In Krech, the Defendant was arrested for DWI and was read the Minnesota Implied Consent Advisory, which tells the person under arrest that they have the right to consult with an attorney prior to testing. Mr. Krech stated that he wanted to call an attorney so the police gave him access to a telephone and multiple phone books starting at 2:37 a.m.
At 2:44 a.m., Mr. Krech made a single phone call to an attorney and left a voice-mail message. At 2:48 a.m. the police suggested that Mr. Krech might want to use the phone books to try and contact another attorney but Mr. Krech declined to do so.
At 2:55 a.m., Mr. Krech was told he had a "couple more minutes" to reach an attorney and at 3:02 a.m., Mr. Krech was told his time was up. Mr. Krech subsequently submitted to a breath test and the result revealed an alcohol concentration level of .12.
Mr. Krech subsequently challenged the revocation of his driver's license and argued that his right to counsel prior to testing had been violated. The District Court upheld the license revocation and on appeal, the Minnesota Court of Appeals affirmed the District Court, stating:
"A driver who is suspected of driving while impaired has a limited right to consult with an attorney before deciding whether to submit to chemical testing. (citation omitted) The driver's limited right to consult with an attorney prior to testing is vindicated if the person is provided with a telephone prior to testing and given a reasonable time to contact and talk with counsel. (quotation omitted). If the driver is unable to contact an attorney within a reasonable time, the person may be required to make a decision regarding testing in the absence of counsel."
"Several factors are relevant to the question whether a driver was given a reasonable opportunity to consult with counsel. These factors include whether the driver made a good-faith and sincere effort to reach an attorney, Palme v Commissioner of Pub. Safety, 541 N.W.2d 340, 345 (Minn. App. 1995), review denied (Minn. Feb. 27, 1996), the time of day when the driver attempted to contact an attorney, Kuhn, 488 N.W.2d at 842, and the length of time the driver has been under arrest. Id. In this case, these factors lead to the conclusion that Krech had a reasonable opportunity to consult with counsel.

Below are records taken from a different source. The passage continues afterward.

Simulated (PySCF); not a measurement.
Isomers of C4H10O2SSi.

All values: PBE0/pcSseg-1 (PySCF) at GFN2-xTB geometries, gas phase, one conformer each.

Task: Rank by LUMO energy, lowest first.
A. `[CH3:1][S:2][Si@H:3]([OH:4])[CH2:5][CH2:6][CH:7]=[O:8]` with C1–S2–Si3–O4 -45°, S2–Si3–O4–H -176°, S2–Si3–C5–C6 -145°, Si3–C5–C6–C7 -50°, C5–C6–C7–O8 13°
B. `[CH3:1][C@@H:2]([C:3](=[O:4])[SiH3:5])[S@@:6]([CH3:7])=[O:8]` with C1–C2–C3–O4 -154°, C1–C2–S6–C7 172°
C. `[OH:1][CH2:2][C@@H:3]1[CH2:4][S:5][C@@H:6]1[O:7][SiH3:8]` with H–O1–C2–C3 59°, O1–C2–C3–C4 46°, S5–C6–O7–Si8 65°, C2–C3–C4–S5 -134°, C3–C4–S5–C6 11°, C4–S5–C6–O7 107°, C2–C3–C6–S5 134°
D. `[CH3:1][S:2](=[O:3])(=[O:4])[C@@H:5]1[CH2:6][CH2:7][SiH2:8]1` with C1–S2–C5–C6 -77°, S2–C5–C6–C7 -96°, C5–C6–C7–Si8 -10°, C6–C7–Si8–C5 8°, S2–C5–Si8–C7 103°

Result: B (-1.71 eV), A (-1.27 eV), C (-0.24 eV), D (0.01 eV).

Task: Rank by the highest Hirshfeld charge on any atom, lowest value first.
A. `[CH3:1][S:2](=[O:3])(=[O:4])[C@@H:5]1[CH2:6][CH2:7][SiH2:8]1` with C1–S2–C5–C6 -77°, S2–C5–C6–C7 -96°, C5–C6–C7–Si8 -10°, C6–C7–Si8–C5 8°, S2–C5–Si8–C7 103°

First, as the district court noted, Krech declined to call other attorneys after leaving a voice-mail message for one attorney. This court has differentiated between "refusing to contact more than one attorney" and making a "good-faith and sincere effort" to call multiple attorneys. Id. at 841; see also Linde v. Commissioner of Pub. Safety, 586 N.W.2d 807, 810 (Minn. App. 1998) (concluding that driver's limited right to counsel was vindicated in part because he refused to contact more than one attorney), review denied (Minn. Feb. 18, 1999). Krech's insistence on contacting only one attorney demonstrates a lack of a good-faith and sincere effort to reach an attorney.
Second, we acknowledge that "[a] driver should be given more time in the early morning hours when contacting an attorney may be more difficult." Kuhn, 488 N.W.2d at 842. But this factor is less relevant if a driver leaves a message for only one attorney because attorneys are unlikely to receive and return telephone calls in the early morning hours. See Palme, 541 N.W.2d at 345 ("A driver cannot be permitted to wait indefinitely for a call that may never come.").
Third, Krech was given a reasonable amount of time in which to contact an attorney. This court has held that it was reasonable for an officer to terminate a driver's attorney time after 29 minutes because the driver actually reached one attorney, was told that another attorney would call him back, and did not attempt to contact other attorneys. Id. Similarly, in this case, Krech was given 25 minutes to reach an attorney and declined to call other attorneys even though he had no particular reason to believe that the first attorney would return his message at 3:00 a.m. Krech contends that his preferred attorney would have heard a busy signal if Krech had used the telephone to call other attorneys. But the district court found that the record is unclear as to whether Krech included a call-back number in his voicemail message, and Krech has not shown that the district court clearly erred in that finding. In any event, Krech was aware that he had a limited time in which to reach an attorney and chose to wait for one attorney to return his message rather than to increase his chances of obtaining legal advice by calling multiple attorneys.
Based on the undisputed facts, we conclude that Krech was given a reasonable opportunity to consult with an attorney. Thus, the district court did not err by concluding that Krech's limited right to counsel was vindicated."
Moral of the Story: You have a limited right to talk to a lawyer prior to testing - But not necessarily the one you want the most.